Home | About | Sematext search-lucene.com search-hadoop.com
 Search Hadoop and all its subprojects:

Switch to Threaded View
Pig >> mail # dev >> Begin a discussion about Pig as a top level project

Copy link to this message
Re: Begin a discussion about Pig as a top level project
I concur with Santhosh here. I think main question we need to answer
here is how close our ties are with Hadoop currently and how it will
be in future ? When Pig was originally designed the intent was to keep
it backend neutral, so  much so that there was a reference backend
implementation (also known as local engine) which had nothing to do
with Hadoop. But things have changed since then. Hadoop's local mode
is adopted in favor of Pig's own local mode. We have moved from being
backend agnostic to hadoop favoring. And while this was happening, it
seems we tried to keep Pig Latin language independent of hadoop
backend  while Pig runtime started to make use of hadoop concepts.

Apart from design decisions, this move also has a practical impact on
our codebase. Since we adopted Hadoop more closely, we got rid of an
extra layer of abstraction and instead started using similar
abstractions already existing in Hadoop. This has a positive impact
that it simplified the codebase and provides tighter integration with
So, if we are continuing in a direction where Hadoop is our only
backend (or atleast a favored one), close ties to Hadoop are useful
because of the reasons Alan and Dmitriy pointed out. if not, then I
think moving out to TLP makes sense. Since, there is no efforts which
I am aware of, is trying to plug in a different backend for Pig, I
think maintaining close ties with Hadoop is useful for Pig. In future
when there is a different distributed computing platform comes up
which we want to use as backend, we can revisit our decision. So, as
for things stand today I am -1 to move out of  Hadoop.

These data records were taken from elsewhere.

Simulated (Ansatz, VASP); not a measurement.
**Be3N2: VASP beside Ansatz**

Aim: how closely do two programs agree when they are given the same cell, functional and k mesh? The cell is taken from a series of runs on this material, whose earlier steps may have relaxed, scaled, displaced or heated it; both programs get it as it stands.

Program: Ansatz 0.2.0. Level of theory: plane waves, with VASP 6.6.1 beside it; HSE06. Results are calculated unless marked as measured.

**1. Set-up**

And I would also like to reiterate my point that though Pig runtime
may continue to get closer to Hadoop, we shall keep Pig Latin
completely backend agnostic.


On Sat, Apr 3, 2010 at 12:43, Santhosh Srinivasan <[EMAIL PROTECTED]> wrote:
> I see this as a multi-part question. Looking back at some of the
> significant roadmap/existential questions asked in the last 12 months, I
> see the following:
> 1. With the introduction of SQL, what is the philosophy of Pig (I sent
> an email about this approximately 9 months ago)
> 2. What is the approach to support backward compatibility in Pig (Alan
> had sent an email about this 3 months ago)
> 3. Should Pig be a TLP (the current email thread).
> Here is my take on answering the aforementioned questions.
> The initial philosophy of Pig was to be backend agnostic. It was
> designed as a data flow language. Whenever a new language is designed,
> the syntax and semantics of the language have to be laid out. The syntax
> is usually captured in the form of a BNF grammar. The semantics are
> defined by the language creators. Backward compatibility is then a
> question of holding true to the syntax and semantics. With Pig, in
> addition to the language, the Java APIs were exposed to customers to
> implement UDFs (load/store/filter/grouping/row transformation etc),
> provision looping since the language does not support looping constructs
> and also support a programmatic mode of access. Backward compatibility
> in this context is to support API versioning.
> Do we still intend to position as a data flow language that is backend
> agnostic? If the answer is yes, then there is a strong case for making
> Pig a TLP.
> Are we influenced by Hadoop? A big YES! The reason Pig chose to become a
> Hadoop sub-project was to ride the Hadoop popularity wave. As a
> consequence, we chose to be heavily influenced by the Hadoop roadmap.
> Like a good lawyer, I also have rebuttals to Alan's questions :)
> 1. Search engine popularity - We can discuss this with the Hadoop team
> and still retain links to TLP's that are coupled (loosely or tightly).
> 2. Explicit connection to Hadoop - I see this as logical connection v/s
> physical connection. Today, we are physically connected as a
> sub-project. Becoming a TLP, will not increase/decrease our influence on
> the Hadoop community (think Logical, Physical and MR Layers :)